'Batman: The Long Halloween' Is an Essential, Perfect Comic
It doesn't have to be October 31 to enjoy Batman's greatest epic.
Whether it’s October 31 or not, The Long Halloween is required reading for anyone willing to call themselves fans of the Dark Knight. No story in all of American comics encapsulates Batman and the world he inhabits better.
Written by Jeph Loeb and released in separate issues throughout 1996 until 1997, The Long Halloween is both a lauded piece of comics literature and an example of clever marketing. Each issue of its year-long tale was themed around its release on the calendar, but the gimmick also helped clarify the story it was telling.

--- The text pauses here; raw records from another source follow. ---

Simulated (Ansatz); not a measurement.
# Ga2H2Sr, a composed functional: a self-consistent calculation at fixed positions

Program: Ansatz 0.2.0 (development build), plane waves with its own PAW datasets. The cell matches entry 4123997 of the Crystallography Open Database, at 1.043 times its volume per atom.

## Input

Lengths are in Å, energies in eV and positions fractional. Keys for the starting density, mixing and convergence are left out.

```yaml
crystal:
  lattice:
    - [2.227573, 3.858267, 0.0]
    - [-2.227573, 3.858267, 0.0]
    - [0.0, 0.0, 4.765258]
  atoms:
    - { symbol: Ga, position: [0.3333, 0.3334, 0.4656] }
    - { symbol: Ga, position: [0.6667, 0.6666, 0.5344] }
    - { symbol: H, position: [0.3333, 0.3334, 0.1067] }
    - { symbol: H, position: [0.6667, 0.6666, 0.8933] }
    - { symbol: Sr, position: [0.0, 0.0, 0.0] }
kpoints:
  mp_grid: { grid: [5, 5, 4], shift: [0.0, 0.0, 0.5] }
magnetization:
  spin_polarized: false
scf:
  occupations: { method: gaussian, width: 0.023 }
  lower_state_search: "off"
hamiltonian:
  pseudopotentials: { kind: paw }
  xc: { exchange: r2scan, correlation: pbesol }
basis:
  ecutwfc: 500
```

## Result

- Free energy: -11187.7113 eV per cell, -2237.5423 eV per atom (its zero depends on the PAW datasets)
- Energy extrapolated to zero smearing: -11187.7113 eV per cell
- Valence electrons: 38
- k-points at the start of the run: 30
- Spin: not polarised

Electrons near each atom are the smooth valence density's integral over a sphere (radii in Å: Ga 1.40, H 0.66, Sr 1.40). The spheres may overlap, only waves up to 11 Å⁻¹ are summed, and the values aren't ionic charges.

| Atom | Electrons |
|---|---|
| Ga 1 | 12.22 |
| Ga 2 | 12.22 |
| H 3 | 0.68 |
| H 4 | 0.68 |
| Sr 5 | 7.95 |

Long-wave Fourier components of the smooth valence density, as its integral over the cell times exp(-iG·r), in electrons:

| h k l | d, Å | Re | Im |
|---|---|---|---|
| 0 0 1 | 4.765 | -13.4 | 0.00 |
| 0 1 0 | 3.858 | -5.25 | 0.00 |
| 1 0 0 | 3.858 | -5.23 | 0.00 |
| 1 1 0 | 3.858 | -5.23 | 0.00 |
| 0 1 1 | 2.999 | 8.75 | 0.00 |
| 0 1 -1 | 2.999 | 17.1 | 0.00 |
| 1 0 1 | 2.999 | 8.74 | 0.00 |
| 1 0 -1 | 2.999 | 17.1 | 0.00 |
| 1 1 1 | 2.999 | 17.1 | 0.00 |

A detective mystery wrapped in a Godfather-esque mafia drama (with healthy doses of Silence of the Lambs), The Long Halloween follows Batman in a 12-month effort to catch Holiday, a serial killer who targets members of Gotham’s warring crime families on every holiday of the month. Holiday begins on Halloween, thus kicking off “The Long Halloween.”
Loeb’s epic is one of the most influential Batman sagas of all time, perhaps even more than The Dark Knight Returns. Unlike Frank Miller’s story of a comeback in dystopia, Loeb and Tim Sale, along with Gregory Wright on inks, portray a noir-infused Gotham at its most vulnerable while Batman is at his peak, squaring off against characters whose defining traits are exaggerated to frightening degrees.
The stylized art of a hard-boiled story echoes a firm understanding of Batman’s inherent contradictions: He’s a billionaire with time to moonlight as a detective, while neither persona is really true. The Long Halloween is a contradictory novel weaving a gritty mystery that flirts with the impossible.
The Long Halloween is also one of the most definitive interpretations of Harvey Dent and his becoming of Two-Face, in showing an altruistic D.A. pushed past the point of no return. It’s one of the most devastating points in Christopher Nolan’s The Dark Knight, and Telltale has also mined Dent’s descent in Batman: The Telltale Series, but both owe much to Loeb’s story. Any time Dent, Gordon, and Batman gather around the Batsignal, that’s The Long Halloween’s legacy.
Perhaps most emblematic of any Batman story is its damage to the man himself, Bruce Wayne. In his pursuit of Holiday, Bruce is oft reminded of his parent’s murder. This is rote in 2016, but in The Long Halloween the tragedy remains potent come Mother’s and Father’s Day. Bruce’s psychological stress — on top of some posthumous smearing of the Wayne name — is unmatched even with other revelatory Wayne skeletons like Scott Snyder’s Court of Owls.
The Long Halloween is everything great about Batman that has little to do with the Pagan festival it’s named after. It’s only because of its cool title that makes Loeb’s enduring saga fitting for October, but The Long Halloween is a good mystery (with a somewhat disappointing twist) perfect for any time of the year. It’s just good timing if you choose to pick it up now.